SPRINGFIELD, Ill. (AP) - Low-level marijuana possession should be decriminalized and punished with traffic ticket-like fines as part of a criminal justice “realignment” to reduce Illinois’ crowded prison system, a lawmaker from suburban Chicago said Wednesday.
Rep. Michael Zalewski, a Democrat from Riverside, told the House Judiciary Committee that legislation he plans to offer also would lessen the penalty for small amounts of heroin and cocaine possession to relieve packed prisons but also to unburden law enforcement labs from conducting drug testing for crimes that eventually might be dismissed.
The marijuana proposal, which a proponent suggested would carry a $250 fine on first offense, is among a series of sentence-lightening bills pushed by Zalewski, a former prosecutor. He reversed course after he was rebuffed last fall on an initiative to get tougher on people with illegal weapons. Critics said it would further strain the prisons.
“To make sure we’re not overburdening the system, it’s going to take these types of bills to do that,” Zalewski told the committee. “If it shocks your conscience, and you’re saying to yourself, ’Wow, this is really what it would take?’ … Yeah, it would. … It’s going to take sort of a radical approach and it’s going to take some difficult votes by members of the General Assembly.”
The committee heard the proposals without taking a vote. Zalewski said he’s just begun talking to colleagues to gauge support and isn’t sure when he’ll ask for the panel’s approval.
There are 49,000 inmates in a correctional system designed for 32,000, a number based on single-celling inmates that officials say isn’t standard anywhere in the nation.
Rep. Dennis Reboletti, an Elmhurst Republican, said state prisons hold about 4,500 more inmates than they should.
Zalewski’s other measures similarly take more lenient approaches to other crimes that account for large numbers of state prison inmates. They would require prison for retail theft only above $500, instead of $300 currently; and for other theft above $1,000, instead of $500. Another bill would require defendants in low-level drug cases to be released from jail while awaiting trial; and one would reserve tougher gun prosecution for those with violent pasts.
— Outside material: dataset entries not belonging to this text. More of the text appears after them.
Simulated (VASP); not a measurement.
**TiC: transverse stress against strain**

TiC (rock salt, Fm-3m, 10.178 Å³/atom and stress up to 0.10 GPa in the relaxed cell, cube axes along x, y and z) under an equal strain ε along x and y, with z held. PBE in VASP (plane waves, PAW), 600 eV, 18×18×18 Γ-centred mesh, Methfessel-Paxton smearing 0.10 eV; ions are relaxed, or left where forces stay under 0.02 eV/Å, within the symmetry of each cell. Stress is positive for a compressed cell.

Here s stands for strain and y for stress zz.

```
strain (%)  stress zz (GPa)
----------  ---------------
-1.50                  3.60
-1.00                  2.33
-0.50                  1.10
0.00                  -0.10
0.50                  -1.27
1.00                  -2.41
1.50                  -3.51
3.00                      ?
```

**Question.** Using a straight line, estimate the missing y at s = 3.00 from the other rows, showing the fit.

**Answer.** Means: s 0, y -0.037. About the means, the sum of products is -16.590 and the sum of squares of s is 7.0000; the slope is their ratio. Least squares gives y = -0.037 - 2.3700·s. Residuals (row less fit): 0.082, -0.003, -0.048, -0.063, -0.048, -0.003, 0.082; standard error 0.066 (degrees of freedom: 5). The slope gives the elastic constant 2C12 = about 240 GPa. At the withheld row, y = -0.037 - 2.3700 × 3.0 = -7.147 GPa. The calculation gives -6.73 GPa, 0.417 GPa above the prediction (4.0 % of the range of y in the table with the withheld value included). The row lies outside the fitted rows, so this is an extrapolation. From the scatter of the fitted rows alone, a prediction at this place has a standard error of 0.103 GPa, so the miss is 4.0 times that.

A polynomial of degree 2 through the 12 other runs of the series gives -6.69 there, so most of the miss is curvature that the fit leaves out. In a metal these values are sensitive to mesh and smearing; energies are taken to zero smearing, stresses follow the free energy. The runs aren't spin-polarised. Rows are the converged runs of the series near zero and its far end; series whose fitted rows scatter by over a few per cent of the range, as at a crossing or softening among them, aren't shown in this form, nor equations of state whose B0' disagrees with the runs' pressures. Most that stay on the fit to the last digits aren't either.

The “broader conversation” on crime and sentencing, as Zalewski calls it, began with his advocacy last year of legislation to stiffen gun-crime sentences. A legislative priority for Chicago Mayor Rahm Emanuel in his fight against city violence, Zalewski is still pushing it, although he didn’t bring it up Wednesday. It ran into a buzz saw of opposition during the fall session from black legislators and others who said it would target young minority men and put them in prisons that have no room for them.
One of those who opposed the tougher gun sentences, but appeared supportive of Zalewski’s relief measures Wednesday, is John Maki, executive director of the nonpartisan prison watchdog the John Howard Association.
“We’re simply out of space. We’re in the unfortunate situation of spending too much on our prison system - about $1.3 billion - but given how many folks are in there, we don’t spend nearly enough,” Maki testified, predicting a court will step in and order population reduction.
Zalewski quibbled with describing his marijuana legislation as “decriminalization,” saying it’s “realigning the cannabis code.” He said experts say there are too many people in prison for possessing small amounts of drugs. He said in other instances, judges dismiss cases because of crowded dockets, wasting the time and efforts of law enforcement labs to test and measure the contraband.
Zalewski said details of the measure are still being worked out - it’s not been put into legislation yet. But Patrick Coughlin, deputy chief of the Cook County State’s Attorney’s narcotics bureau, said those caught with less than 30 grams of pot - about an ounce - would pay $250 for a first offense, instead of facing up to a year in jail.
Those caught with up to 3 grams of heroin, cocaine or other controlled substances, could spend three years in prison, instead of four.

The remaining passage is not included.